These are, says Evans, sculptures, on a tiny scale, created using ancient techniques. “You spend hours trying to figure out how the hell you're going to get the best out of the stone. The stone is almost speaking to you and you're trying to tease out what the stone is trying to say.”
“You spend hours trying to figure out how the hell you're going to get the best out of the stone, to tease out what the stone is trying to say.”
In fact, Evans’s career in jewellery – after studying at the Cass (now London Metropolitan University) – began in the fashion world in the 80s and 90s, before teaching jewellery design at Central Saint Martins for 13 years. With a growing interest in sustainable jewellery making and rediscovering ancient techniques, she finally went out on her own again, with a promise to herself never to source anything newly mined, from stones to gold.
And it is the ancient that is as appealing to her as the geography. A keen archaeologist as a child, her Sands of Time collection features archetypes of jewellery recast as ghosts of themselves using the ancient technique of cuttlefish casting. One is cast from a 14th century pilgrim’s ring, another from a Roman signet ring.
Her Meta collection has similar themes, but perhaps even more layered. To create it, she carved sculptures of rings in silver, complete with sculpted gemstones, then cast them using Delft clay, another age-old technique.
“It's looking at how you lose information, especially with the sand casting, because sand casting almost creates a pixelated finish,” she says. “There's a ghost of a stone, but it's not actually present. That’s the narrative.”
Christopher Thompson Royds: Designing with Daisies
Forging delicate petals, leaves and blades of grass from gold might seem like the most complex and demanding of tasks for a jeweller – and there’s certainly an exceptional skill at work in Christopher Thompson Royds’ pieces. Yet it is a quest for simplicity – simple designs and a memory of simpler times – that drives the artist and goldsmith.
“In a way, it's working directly from nature,” he says. “I'm not a great sketcher, so I have a tendency to go straight into metal and make brass models and then, in a way, extracting the flowers or reducing them to these elements that make sense.”
The result is a series of delicate sculptures in metal that have the natural, organic flow of real foliage, but with refined, considered surfaces that capture the essence of flowers without overworking the detail. “Invariably, it's just one small part that makes us go, ‘oh, that's a buttercup or that's a daisy. A long as you can sort of capture that, then it does the work for you.”
And while they might look like works of art, displayed like botanical specimens under cloches, they are in fact eminently practical – pull the flower from the top of a stem and you find a delicious little earring ready to wear.
"My attraction to flowers is going back to our very first interaction with adornment - most people have made daisy chains, or put a flower behind their ear."
If that sounds sophisticated, the intention behind it is anything but, says Thompson Royds, whose work is not only privately-collected, but represented in global collections, including the V&A in London. “My attraction to flowers is that, in a way, we’re going back to our very first interaction with adornment that most of us have as children – most people have made daisy chains, or put a flower behind their ear. It's that element of going back to something more simple.”
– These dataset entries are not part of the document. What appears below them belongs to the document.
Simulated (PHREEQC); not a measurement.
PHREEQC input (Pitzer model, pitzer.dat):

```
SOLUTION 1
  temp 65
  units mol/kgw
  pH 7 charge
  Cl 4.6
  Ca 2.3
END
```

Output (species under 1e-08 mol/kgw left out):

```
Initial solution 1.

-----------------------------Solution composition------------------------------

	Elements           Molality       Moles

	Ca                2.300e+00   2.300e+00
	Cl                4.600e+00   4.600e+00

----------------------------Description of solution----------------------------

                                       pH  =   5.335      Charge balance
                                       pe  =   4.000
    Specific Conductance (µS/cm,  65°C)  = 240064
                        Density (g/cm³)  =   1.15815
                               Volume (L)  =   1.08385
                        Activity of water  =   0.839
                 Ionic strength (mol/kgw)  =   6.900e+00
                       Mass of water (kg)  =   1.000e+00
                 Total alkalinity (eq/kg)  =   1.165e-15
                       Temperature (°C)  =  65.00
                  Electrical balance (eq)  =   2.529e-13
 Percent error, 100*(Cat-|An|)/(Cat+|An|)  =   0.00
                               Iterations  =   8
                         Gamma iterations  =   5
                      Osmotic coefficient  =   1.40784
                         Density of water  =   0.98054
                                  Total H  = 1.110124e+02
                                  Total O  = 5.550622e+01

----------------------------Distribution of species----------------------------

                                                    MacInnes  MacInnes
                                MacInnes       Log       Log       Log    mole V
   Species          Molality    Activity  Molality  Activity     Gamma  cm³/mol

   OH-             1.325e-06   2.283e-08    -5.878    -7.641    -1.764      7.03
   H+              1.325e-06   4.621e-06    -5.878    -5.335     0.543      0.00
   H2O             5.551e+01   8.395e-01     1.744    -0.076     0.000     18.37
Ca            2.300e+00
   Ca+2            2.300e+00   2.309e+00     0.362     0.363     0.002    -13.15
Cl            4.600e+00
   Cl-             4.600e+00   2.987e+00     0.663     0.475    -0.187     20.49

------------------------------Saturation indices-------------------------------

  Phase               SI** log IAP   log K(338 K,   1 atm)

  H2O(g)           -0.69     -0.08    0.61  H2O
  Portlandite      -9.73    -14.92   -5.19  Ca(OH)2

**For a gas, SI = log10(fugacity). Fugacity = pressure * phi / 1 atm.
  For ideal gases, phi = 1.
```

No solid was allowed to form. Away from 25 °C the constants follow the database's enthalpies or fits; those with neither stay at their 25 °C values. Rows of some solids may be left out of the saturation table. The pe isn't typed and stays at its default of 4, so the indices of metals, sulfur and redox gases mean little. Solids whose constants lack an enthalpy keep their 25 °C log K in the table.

One of his most charming pieces, in fact, is his gold daisy chain – a construction that is audaciously (and deceptively) simple: a series of daisies connected through the stems, in exactly the way children have always made daisy chains.
“I think fine jewellery can get very caught up in the value of the stones,” says Thompson Royds. “In a way that this work is much more about a more simple narrative, trying to make people imagine that they've just come back from a walk in the countryside.”
Not that his work is entirely pastoral. In fact, it is the resilience of wild flowers, their underdog status, that attracted him, while living in Amsterdam, to begin forging them from gold.
“You'd be bicycling around, and you’d just find these amazing wild poppies and buttercups in these urban areas. Yet if you have daisies in your lawn, that's a nightmare. You want to get rid of them. So there's an element of celebrating these unsung heroes. And so that's why I recreate them in gold, because gold is a valuable material. It's imbuing them with the value of celebrating things that are overlooked.”
Lucie Gledhill: Making Chains Great Again
An oft-overlooked part of the jewellery repertoire, chain is to the uninitiated merely the thing you hang a pendant from, the vehicle to hold charms, or a connector between more important elements. But for Lucie Gledhill, chainmaking is the main event, and her work takes this intricate skill to levels of beauty and nuance that a machine could never replicate.
“I find the relationship between the handmade and the machine-made really interesting, because obviously machine chain is just so ubiquitous,” she explains. “But to have a handmade chain is a different thing. For example, my curb chains are usually graduated, very difficult to replicate in machine chain, and they always have a handmade quality.”
Indeed, though her pieces are beautifully finished, Gledhill will sometimes deliberately leave little nuggets of texture on the links or exploit the qualities of different metals to create something with an element of chance that would confound a machine.
A recent development after taking a break during lockdown, for example, is to re-examine the relationship between her rope chains and curb chains to create “a sort of ropey, curby, fused-gold collection” that relies on the different melting temperatures of white and yellow gold to create uniquely ‘squishy’ chains. “You can really see the liquid metal in the finished piece. It’s quite… fleshy.”
Led by the process as much as the theory, Gledhill came to chainmaking during her Masters at the Royal College of Art, where an interest in repetitive meditative making practices and the discovery of a fob chain belonging to her great grandfather came together.
"I fell in love with making chain. It never becomes boring for me."
“I loved the graduation on the chain and I wanted to take that element and really exaggerate it. So I made a sculptural chain where each link was ever so slightly smaller, with links as small and as large as I could possibly make them, so I was working within the limits of my own physical strength. And I fell in love with making chain. It never becomes boring for me.”
Anyone who’s attempted to make chain will know that one woman’s meditation is another person’s screaming frustration, but for Gledhill, who learned to solder at the tender age of seven under the tutelage of her father, a hobby jeweller, there is, she says, an element of play.
“There’s unlimited patterns you can play with. And I love that chain adds strength and flexibility to a rigid material. You take a wire and you turn it into a kind of flexible, wonderful, watery, liquid chain.”
A skilled metallurgist, she plays with the alloys of gold, too, adding ever more dimensions to the work. “What I love about gold is that, because it's so beautiful, humans have engineered it to the point where there's an alloy for everything. It can be soft and buttery and pale and almost green, and then it can be rich and coppery and springy and all flaky. It can do all these amazing things depending on how you mix it. That really excites me.”
All works at the 'Quartet: Goldsmiths In London Now' exhibition are for sale. The exhibition is at the Bing Gallery at Sotheby’s, New Bond Street, from 6-22 May and 28 May – 30 June.